Reliability, availability and scale – an interlude

jorangreef · on July 25, 2011

I have this idea in mind of a system where nodes are symmetrical and each node contains a vertically integrated stack, all within a single, evented process.

So instead of having asymmetrical services (database, web server, workers, logging, messaging) spread across clusters of symmetrical nodes, one would have all of these services within a single process on a single core machine.

Each node would be responsible for itself: from the time it boots to the time it dies, continuously integrating from the master trunk, accepting data partitions from other nodes, checking up on the health of other nodes etc.

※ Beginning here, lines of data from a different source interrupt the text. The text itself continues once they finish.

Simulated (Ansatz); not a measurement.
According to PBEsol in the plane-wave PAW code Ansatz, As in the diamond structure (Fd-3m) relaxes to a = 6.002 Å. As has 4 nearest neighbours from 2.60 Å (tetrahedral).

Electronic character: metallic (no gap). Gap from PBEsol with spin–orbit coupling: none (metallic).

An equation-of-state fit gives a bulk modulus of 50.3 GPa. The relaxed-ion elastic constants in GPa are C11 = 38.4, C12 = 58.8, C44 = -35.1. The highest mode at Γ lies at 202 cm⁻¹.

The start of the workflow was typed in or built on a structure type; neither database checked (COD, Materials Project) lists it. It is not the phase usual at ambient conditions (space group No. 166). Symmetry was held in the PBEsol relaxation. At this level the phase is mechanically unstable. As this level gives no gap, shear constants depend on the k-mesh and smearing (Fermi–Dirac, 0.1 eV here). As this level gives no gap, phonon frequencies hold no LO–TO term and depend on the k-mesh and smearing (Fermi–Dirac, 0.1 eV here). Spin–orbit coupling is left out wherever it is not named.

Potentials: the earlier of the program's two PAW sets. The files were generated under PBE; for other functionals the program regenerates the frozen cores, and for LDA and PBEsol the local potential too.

One advantage would be that data and workload are evenly distributed, for example each node would have a few workers running which would only operate on local data. So all services would automatically be sharded, not just the database. If each node's workers only operate on local data this would simplify locking across workers throughout the system.

There would be no master nodes, rather replica sets, all multi-master similar to Dynamo. Expanding capacity across all services would mean booting a new instance in EC2.

Also, having the services vertically integrated within a single evented process would eliminate network overhead, deserialization/serialization overhead, parsing overhead, queue contention, locking etc.

Everything could be written in the same language, to make for easier extensibility, more in-house understanding of core components, and more opportunities to reduce waste.

noonat · on Aug 1, 2011

I think the main problem with this approach is that different parts of your stack have different requirements. One part of your stack might require large amounts of RAM for efficient response times, but may be used infrequently, for instance. With a separate server, you can scale that part of the stack independently. If the whole stack lives in every server, you must sacrifice performance or money for that consistency.

IgorPartola · on July 25, 2011

Somewhat OT: I have been lately toying with the idea of removing a part of the cluster logic from the DB, and moving it the client's drivers instead. Basically, it would work something like this:

You have 3 database nodes. Your application requests write access. The DB driver opens an event loop and tries to connect to all three at once. As soon as it has two live connections, it starts a distributed transaction (I know, these are unreliable, but bear with me, and assume that they work for now. This is the same thing as used on the server anyways). The application completes the work, and it is committed to two servers, which is the majority. The third server will replicate the changes as soon as it is able, verifying that the majority of the servers agree that this is in fact a valid changeset.

I think that this approach, combined with a good locking system (e.g.: the client would declare all locks upfront), could result in a robust system. It also makes it easy to change where your system lies on the CAP triangle: just tune your driver to require a connection to all servers, not just the majority to make the system lean more towards consistency, and make downed nodes that are recovering refuse any connections until they are caught up.

Does anyone have any thoughts on this?

Robin_Message · on July 25, 2011

I pretty sure this has been tried (generalised to getting a write lock on more than N/2 of the servers) but I can't find a citation right now.

IgorPartola · on July 25, 2011

Any idea if there was any success with it?

Robin_Message · on July 25, 2011

I've found a reference to it in Jean Bacon's Concurrent Systems. She calls it "quorum assembly", but I can't find any other references with that name (slides on cl.cam.ac.uk are by her, or influenced by her work.) I'm afraid it is probably an idea that has been had many times.

The write quorum (number of nodes you must talk to to do a write) must be > n/2. The read quorum plus the write quorum must be > n (otherwise you can read from outside the write quorum).

So the n=3 case is simple, RQ=WQ=2 as you suggested. I think it wasn't very successful in larger cases because n/2 isn't much better than n, and you have to do some kind of synchronisation between the nodes which is tricky to get write (consider how the write nodes know the other write nodes have done the write.)

In practice, hierarchical schemes where you are reading from a slave which might be behind the master are more common. There you can have 1 write node and n read nodes. Since reads are generally more common than writes, this is great.

IgorPartola · on July 26, 2011

Thanks for the details and the explanation. Makes a lot of sense.

cx01 · on July 25, 2011

> the client would declare all locks upfront

But if the client crashes after acquiring the locks, wouldn't your system be deadlocked?

IgorPartola · on July 25, 2011

Breaking the connection would release the locks.

damienkatz · on July 25, 2011

TCP doesn't "break" connections like that. Cleanly closing sockets breaks connections, but machines that crash or drop off the network won't be noticed until the connection times out, which is typically on the order of many minutes.

IgorPartola · on July 25, 2011

I realize that. My point is that existing locking systems work this way. For example, MySQL releases any table locks, rolls back the transaction and drops all temporary tables whenever the connection is closed or times out. This is no worse than what we already have.